The wolves Skoll and Hati, who have hunted the sun and the moon through the skies since the
beginning of time, will at last catch their prey. The stars, too, will disappear, leaving nothing but
a black void in the heavens. Yggdrasil, the great tree that holds the cosmos together, will
tremble, and all the trees and even the mountains will fall to the ground. The chain that has been
holding back the monstrous wolf Fenrir will snap, and the beast will run free. Jormungand, the
mighty serpent who dwells at the bottom of the ocean and encircles the land, will rise from the
depths, spilling the seas over all the earth as he makes landfall.
3
Loki breaks free (Ernst H. Walther, 1897)
These convulsions will shake the ship Naglfar (“Nail Ship”[2]) free from its moorings. This ship,
which is made from the fingernails and toenails of dead men and women, will sail easily over the
flooded earth. Its crew will be an army of giants, the forces of chaos and destruction. And its
captain will be none other than Loki, the traitor to the gods, who will have broken free of the
chains in which the gods have bound him.
Fenrir, with fire blazing from his eyes and nostrils, will run across the earth, with his lower jaw
on the ground and his upper jaw against the top of the sky, devouring everything in his path.
Jormungand will spit his venom over all the world, poisoning land, water, and air alike.
The dome of the sky will be split, and from the crack shall emerge the fire-giants
from Muspelheim. Their leader shall be Surt, with a flaming sword brighter than the sun in his
hand. As they march across Bifrost, the rainbow bridge to Asgard, the home of the gods, the
bridge will break and fall behind them. An ominous horn blast will ring out; this will
be Heimdall, the divine sentry, blowing the Gjallarhorn to announce the arrival of the moment
the gods have feared. Odin will anxiously consult the head of Mimir, the wisest of all beings, for
counsel.
The gods will decide to go to battle, even though they know what the prophecies have foretold
concerning the outcome of this clash. They will arm themselves and meet their enemies on a
battlefield called Vigrid (Old Norse Vígríðr, “Plain Where Battle Surges”[3]).
4
“Odin and Fenrir, Freyr and Surt” by Emil Doepler (1905)

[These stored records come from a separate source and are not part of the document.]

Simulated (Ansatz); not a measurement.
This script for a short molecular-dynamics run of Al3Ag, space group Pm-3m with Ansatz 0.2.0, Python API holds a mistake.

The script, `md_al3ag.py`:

Odin will fight Fenrir, and by his side will be the einherjar, the host of his chosen human
warriors whom he has kept in Valhalla for just this moment. Odin and the champions of men will
fight more valiantly than anyone has ever fought before. But it will not be enough. Fenrir will
swallow Odin and his men. Then one of Odin’s sons, Vidar, burning with rage, will charge the
beast to avenge his father. On one of his feet will be the shoe that has been crafted for this very
purpose; it has been made from all the scraps of leather that human shoemakers have ever
discarded, and with it Vidar will hold open the monster’s mouth. Then he will stab his sword
through the wolf’s throat, killing him.
“Thor and the Midgard Serpent” by Emil Doepler (1905)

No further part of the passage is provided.